The Transformer, which has quickly become the state-of-the-art architecture for neural language processing, is based on the principle of self-attention, or attention within the same sentence. This allows embeddings not just of words, but of whole phrases and sentences into a rich latent space, letting knowledge from single-language, self-supervised learning transfer to all kinds of supervised downstream tasks. However, we are only beginning to understand what the multiple attention “heads” of the architecture actually learn to attend to, and whether they specialize to linguistic rules as we might expect intuitively.

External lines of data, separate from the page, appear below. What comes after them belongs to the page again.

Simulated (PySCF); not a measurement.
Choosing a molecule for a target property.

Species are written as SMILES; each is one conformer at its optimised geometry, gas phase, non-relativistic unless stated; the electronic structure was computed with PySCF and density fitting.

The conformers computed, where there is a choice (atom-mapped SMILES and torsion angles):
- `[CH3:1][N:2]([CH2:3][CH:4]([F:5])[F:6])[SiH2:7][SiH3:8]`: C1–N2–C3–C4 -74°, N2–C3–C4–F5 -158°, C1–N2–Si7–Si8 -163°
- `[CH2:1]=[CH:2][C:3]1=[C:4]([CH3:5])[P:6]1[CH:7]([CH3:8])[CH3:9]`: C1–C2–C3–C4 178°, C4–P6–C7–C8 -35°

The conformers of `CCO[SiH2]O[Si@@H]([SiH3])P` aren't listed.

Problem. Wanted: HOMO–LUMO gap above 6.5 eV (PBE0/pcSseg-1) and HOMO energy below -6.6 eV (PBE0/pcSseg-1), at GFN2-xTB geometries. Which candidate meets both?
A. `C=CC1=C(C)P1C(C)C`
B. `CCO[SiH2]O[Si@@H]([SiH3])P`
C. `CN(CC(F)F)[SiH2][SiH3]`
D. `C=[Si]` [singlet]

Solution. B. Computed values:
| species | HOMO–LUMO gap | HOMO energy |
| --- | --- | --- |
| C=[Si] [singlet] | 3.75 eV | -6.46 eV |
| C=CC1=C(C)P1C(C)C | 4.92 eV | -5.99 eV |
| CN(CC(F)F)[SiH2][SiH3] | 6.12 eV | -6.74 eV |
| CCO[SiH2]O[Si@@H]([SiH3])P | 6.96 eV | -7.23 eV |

Drawing from the work of Clark et al. and Voita et al., we explore the roles of attention heads by comparing syntactic parses of sentences to the activations they induce in the network. Using a model trained end-to-end for English-to-German translation, we recapitulate some of the phenomena that Clark et al. observed in BERT, which is pre-trained monolingually. For example, we find attention heads whose activations are good predictors of determiners and direct objects in the source sentence.
We also recapitulate the finding of Voita et al. that transformers can learn to prune many heads across various layers without significantly degrading performance. Interestingly, however, we also found that if the learned pruning was reversed—that is, masking heads found to be important, while keeping the rest—performance still was not significantly degraded. This suggests that, while these networks are indeed robust to ablation, specific syntactic functions may be more distributed than suspected.